My problem with a website:
Although the data changes regularly, the structure of the data always remains the same. I try to transfer the content (only the last two columns with the headers: Aktenzeichen and Aufgehoben) to excel in 3 columns (ID-Number, Date, Time) by splitting the values of Aufgehoben in date and time.
My problem is that the values in "Bundesland" and "Amtsgericht" columns (even though I don't need those) have a different frequency of occurrence than the rest of the data and mess up all the trs and tds in the html-structure and so I don't understand how to use the selectors! Any ideas? THX.
my...mmm...code:
Sub GetData()
Const URL = "https://www.zvg.com/appl/aufgehoben.prg?act=getHTML"
Dim html As New HTMLDocument
Dim elmt As Object
Dim x As long
With CreateObject("MSXML2.XMLHTTP")
.Open "GET", URL, False
.send
html.body.innerHTML = .responseText
End With
For x = 0 to ????.Length - 1
Set elmt = html.querySelectorAll("???")
ActiveSheet.Cells(y + 2, 2) = elmt.Item(?).innerText 'Aktenzeichen
ActiveSheet.Cells(y + 2, 3) = elmt.Item(?).innerText 'Date
ActiveSheet.Cells(y + 2, 4) = elmt.Item(?).innerText 'Time
Next
End Sub
Work with arrays, touch the sheet only at the end to reduce I/O, convert to using css selectors and doing your filtering within those selectors, use typed functions and reduce the code complexity.
Results:
Difference over 10,000 runs (single request, multiple parses and placing data in sheet).
Median difference was 5.4 times faster to make those changes over 10,000 runs.

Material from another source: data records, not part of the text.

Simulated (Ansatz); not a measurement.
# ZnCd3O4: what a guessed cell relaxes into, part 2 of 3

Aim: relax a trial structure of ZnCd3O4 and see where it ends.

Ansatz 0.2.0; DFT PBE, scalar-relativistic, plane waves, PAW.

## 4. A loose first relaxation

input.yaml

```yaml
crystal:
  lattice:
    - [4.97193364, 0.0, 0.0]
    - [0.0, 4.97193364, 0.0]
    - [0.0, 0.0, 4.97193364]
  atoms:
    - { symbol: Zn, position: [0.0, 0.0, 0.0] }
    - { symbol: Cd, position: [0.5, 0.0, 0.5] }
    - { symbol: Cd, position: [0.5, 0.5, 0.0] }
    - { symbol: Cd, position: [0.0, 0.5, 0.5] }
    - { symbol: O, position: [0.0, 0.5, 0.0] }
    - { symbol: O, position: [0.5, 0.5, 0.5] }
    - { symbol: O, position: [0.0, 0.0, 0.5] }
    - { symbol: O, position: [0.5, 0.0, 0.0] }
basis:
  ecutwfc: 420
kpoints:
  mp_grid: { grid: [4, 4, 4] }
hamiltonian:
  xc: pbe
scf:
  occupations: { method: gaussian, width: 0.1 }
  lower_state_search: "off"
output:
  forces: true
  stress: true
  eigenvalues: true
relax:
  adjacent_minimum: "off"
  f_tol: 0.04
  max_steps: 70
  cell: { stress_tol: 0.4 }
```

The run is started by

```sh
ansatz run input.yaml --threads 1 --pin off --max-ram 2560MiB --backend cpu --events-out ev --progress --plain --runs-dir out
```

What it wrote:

No other difference in optimizations than described above. ScreenUpdating
was switched off for both.
VBA:
Option Explicit
Public r As Long
Public Sub GetContents()
Dim http As MSXML2.XMLHTTP60, html As MSHTML.HTMLDocument
Set http = New MSXML2.XMLHTTP60: Set html = New MSHTML.HTMLDocument
With http
.Open "GET", "https://www.zvg.com/appl/aufgehoben.prg?act=getHTML", False
.send
html.body.innerHTML = .responseText
End With
Dim colOne As MSHTML.IHTMLDOMChildrenCollection, colTwoAndThree As MSHTML.IHTMLDOMChildrenCollection, i As Long
Set colOne = html.querySelectorAll("td + td > table td + td:nth-child(2)")
Set colTwoAndThree = html.querySelectorAll("td + td > table td + td:nth-child(3)")
Dim headers() As Variant, results() As Variant
headers = Array("ID-Number", "Date", "Time")
ReDim results(1 To 1000, 1 To UBound(headers) + 1)
With colOne
For i = 0 To colOne.Length - 1
UpdateResults results, colOne.Item(i).innerText, colTwoAndThree.Item(i).innerText
Next
End With
results = Application.Transpose(results)
ReDim Preserve results(1 To UBound(headers) + 1, 1 To r)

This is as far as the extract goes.